Thursday, March 06, 2008

Listen Up

People have often wondered, and a few bold ones have even asked, what kind of connection Elijah had with the world. This is asked, or wondered, in many ways.

Did he interact? Could he respond? Was he umm...'all there...' ? (retarded, is usually what they meant)

Yes, Yes, and ummm well, yes.....But Yes, he probably was also mentally retarded. Because we have this picture of his brain from the neurologist that says so.





Actually, when the neurologist-from-hell gave us the first report on his MRI, he said (I found in my journal, and I quote), "We have no way to know what this means for his future. He may have trouble with learning, uhhh, you know, his ABC's."

And then the next day in an email exchange when pressed, said more ominously, but taking a step out of storyland, "He may never walk or talk. There is no way to know."

Allrighty then! That was a little bit more to digest!

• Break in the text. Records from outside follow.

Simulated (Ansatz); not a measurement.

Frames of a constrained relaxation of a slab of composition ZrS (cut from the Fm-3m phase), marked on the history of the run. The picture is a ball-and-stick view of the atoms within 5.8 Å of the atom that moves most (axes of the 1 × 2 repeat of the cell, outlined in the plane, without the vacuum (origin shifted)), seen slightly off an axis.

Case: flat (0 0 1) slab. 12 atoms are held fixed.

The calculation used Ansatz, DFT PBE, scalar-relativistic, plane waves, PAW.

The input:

What most people think of when they hear 'retarded', is 'thank heavens that's not my kid!', as images of large drooling and lumbering adults come to their mind. While this is perfectly normal and even acceptable, it does make it very hard for the parents of a child who is 'differently abled' to try and convince someone else that they do NOT FEEL BURDENED. The drool and the shit and the extra work it takes? Fine. The way a mother feels about her typical child, the way she would do anything to protect him from danger, the way she is torn up inside when she fears he will be treated unfairly, the way she gazes at him while he sleeps with awe and love and gratitude that he has come into her life....all of these things and more, times one hundred, is how a mother feels about her child who was born less entitled than yours. Born into a life on this earth. Just a little less lucky.
I am still astonished at the number of people who have intimated that Elijah's death was somehow freeing for us. When, really? I had embraced this surprising avenue of motherhood with the fervor of discovering a purpose. So when he and all of his specialness was gone? What purpose did I have? I know my purpose, you don't have to point it out. I am only sharing this to try and get it through your fearful heads that parenting a child who needs extra care? Parenting a child who is retarded? Not worth your fear, and it's insulting to those who are living it. Worth the fear of losing a dream maybe, but not ever worth the fear of living it.

6 comments:

Shannon and Carey said...

This is a very good post and I hope lots of people tune in to read it.
Hugs to you.
-Shannon in Austin

Tracey said...

I would never assume that the death of someone's child would ever be a freeing, or a blessing... It could ONLY ever be horrendously painful... And a child that has special needs? A child that has been singled out by God or fates to be more openly different than the rest of us who can hide our differences? I can only imagine that it adds a whole new level of pain.

I've been thinking of you this month. I hope that March is full of less painful memories and more of the sweet, tender memories...

nailgirl said...

I agree when is the death of a child freeing?

Kristen said...

Why are people so incredibly stupid and oblivious? Good grief.

Anonymous said...

You know what - that post was so good. I learnt from you today. Can I ask a question... for you what was the right way for people to meet and approach Elijah? I mean from your perspective as the mother. I met a friend (not a close friend) in the street who had just had a special needs child. I gently leant into the baby’s pram, touched him lightly on his golden hair and commented that he was gorgeous. The mother visibly stiffened and almost physically intercepted my moment of acknowledging the baby. I've lost a child and I HATED when people ignored the fact. So I made darn sure I acknowledged and welcomed her baby, as I would have. However her reaction made me question my actions. The reason I ask is I know from experiencing death - the little things people do and say mean so much. If you can't respond then I do understand. Thanks for sharing your words.

gwendomama said...

anon. i hope that you will email me if you feel comfortable. we have something in common.
to answer your question, the 'right way' for people to greet elijah would have been just to accept our answers which were obviously (to anyone with 1/2 an intuition) a somewhat dismal if rote delivery. elijah did not 'look special needs' until you realized his age. he was strikingly beautiful, so he attracted a lot of attention, and he was also amazingly small, which also attracted attention when his true age was 'disclosed'. this was when the 'shock' would set in.
I don't think you did ANYthing wrong at all - I believe I would have responded the same way.
perhaps the mom is not used to experiencing enthusiasm upon meeting her child. maybe you would like to reach out to her more, maybe not. I think that what you did was completely fine. She is hurting. Her reaction was probably one borne from her pain.